Senior Brighton Students Become Young Leaders

Posted in: News Archive

Six senior Longhill students have just completed seven months as part of the Active Change Foundation’s Young Leaders Programme. The Programme enables young people to explore a cause that they feel passionate about through workshops, community events and a residential course. Its aim is to teach leadership skills and critical thinking to enable them to act as peer mentors, able to train and educate others in the areas of community cohesion, civic resposibilities and extremism.

The Programme included young leaders from many Brighton schools, but Longhill students have been working with schools from Crawley and Tower Hamlets; there are nine Programmes running throughout the country and all participating students met up on the residential course, held at the University of Bedfordshire during half term.  Student Josh White, whose own project focused on the prevention of radicalisation through social media, told us, “It was a mind-opening, interesting experience.  We worked in mixed groups in workshops and worked collaboratively together.  We improved our awareness and learned how to create and focus on our campaigns.  There were people from lots of Brighton schools and we have become good friends and meet up socially out of school.  It’s a good way of making new friends.”

We asked Josh whether he would recommend the Young Leaders Programme and his answer was emphatic.  “Yes.  I definitely think that the Young Leaders Programme and Longhill should work together again in the future, so next year when it comes to around September time I think there should be more people joining.  I think the more people from each school the better because there will be more people representing the school out in public, creating a sense of community, with Longhill connecting with the public.  When we were on our residential, we represented our school to the whole country.”

The Programme clearly enabled students to learn about each other and about the different backgrounds they come from.  Talking about Brighton, Josh told us, “We are very diverse here, so I feel as though the diversity of it has been good for other people to learn about and understand.  We are such a different place and we represent lots of different views and opinions, so it brings them all into one and shows that everyone can have involvement, no matter what their age, gender or sexuality, everyone can be involved and play their part; it all comes down to ideas and empowering change, as opposed to just being about the people behind it – it’s about ideas and getting things done.”

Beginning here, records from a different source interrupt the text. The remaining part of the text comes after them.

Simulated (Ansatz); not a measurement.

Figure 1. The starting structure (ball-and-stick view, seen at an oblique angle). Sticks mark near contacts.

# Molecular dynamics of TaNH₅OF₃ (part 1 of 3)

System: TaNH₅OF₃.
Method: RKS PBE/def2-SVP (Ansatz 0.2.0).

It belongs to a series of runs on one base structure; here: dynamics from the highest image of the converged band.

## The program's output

“Some people had been to Brighton before and some have come since being on the Programme.  They’ve been amazed because it’s so different from London – they love it; they think it’s like a holiday place, but we don’t think of it like that.  We’ve been up to London, which is fun.  We’ve learnt that coming from different places, we all lead different lives.

“We’re not only learning about different opinions, but also about different cultures and lifestyles.  People live different lives in different parts of the country, not just in different countries in the world.”

Longhill is extremely proud of the way in which our students have represented themselves, the school and Brighton as a whole on this Programme and we would like to thank Josh White in particular for his time in taking part in this interview.